Why Florida's Immigrant Children Must Wait Five Years For Health Care
In Florida, children who were born outside the United States -- and live here lawfully -- have to wait five years to qualify for the subsidized health care program known as Florida KidCare.
Sen. Rene Garcia, R-Hialeah, and Rep. Jose Felix Diaz, R-Miami, are sponsoring legislation to drop the five-year waiting period.
The law made its third trip to the legislature this year, and will get its first hearing in the Senate committee Tuesday.
Severiana Novas-Francois went to Tallahassee recently to urge lawmakers to pass this bill. In 2011, she and her three daughters came to the United States legally from the Dominican Republic.

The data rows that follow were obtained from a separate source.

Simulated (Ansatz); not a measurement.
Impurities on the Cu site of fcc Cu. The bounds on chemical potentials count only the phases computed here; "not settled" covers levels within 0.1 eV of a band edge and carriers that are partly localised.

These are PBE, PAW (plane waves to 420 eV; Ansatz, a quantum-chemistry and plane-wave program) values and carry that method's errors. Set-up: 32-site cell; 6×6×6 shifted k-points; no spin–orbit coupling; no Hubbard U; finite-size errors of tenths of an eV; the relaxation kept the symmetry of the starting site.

She said she’s thankful for all the opportunities the U.S. has to offer, but she couldn’t believe her kids weren’t eligible for Florida KidCare.
“Even in my country, there aren’t many opportunities for people,” Novas-Francois says. “But at least you can have health care.”
This waiting period used to be a federal requirement. It was a part of the Personal Responsibility and Work Opportunity Act of 1997. The idea was to encourage immigrants to work hard and earn their access to government assistance programs.
Diana Ragbeer is the director of public policy for The Children’s Trust, a children’s advocacy group that is supporting the bill.
“Then you would be able to afford to buy certain things including your health insurance,” Ragbeer says.
According to Ragbeer, it later became clear that when it comes to health care, it’s cheaper for states to pay for preventative care than it is to treat illnesses.
Then in 2009, former Congressman Lincoln Diaz-Balart changed some language in the federal law that would allow states to choose whether to drop the waiting period. Since then, 29 states have dropped the waiting period.
Last year, some broad language in the legislation suggested that the measure would cover undocumented immigrants as well.
Because of that confusion, the Florida Agency for Health Care Administration estimated that waiving the waiting period would cost the state $500 million. But this year, Ragbeer said the bill is clear about it covering only legally residing immigrant children.
With the clear language in the bill, the state now estimates it would only have to pay $20 million and about $49 million in matching federal funds.
“Now in two places in the bill it is very clearly expressed that nothing in the legislation would cover undocumented children,” Ragbeer says. “So that adds comfort to some members of the legislature who are concerned about that.”
The AHCA estimates that this bill would cover about 26,000 children.
Diaz has high hopes that the bill will pass this year. “I do think they have a better-than-average change of passing this legislation and helping these kids this year,” says Diaz.
As Novas-Francois waits to see what happens with the bill, she says she hopes her children stay healthy.
“You keep fingers crossed all the time, hoping your children don’t get sick,” Novas-Francois says. “It’s hard.”
She’s considering taking her three daughters to get a checkup with doctors in the Dominican Republic when she visits this summer.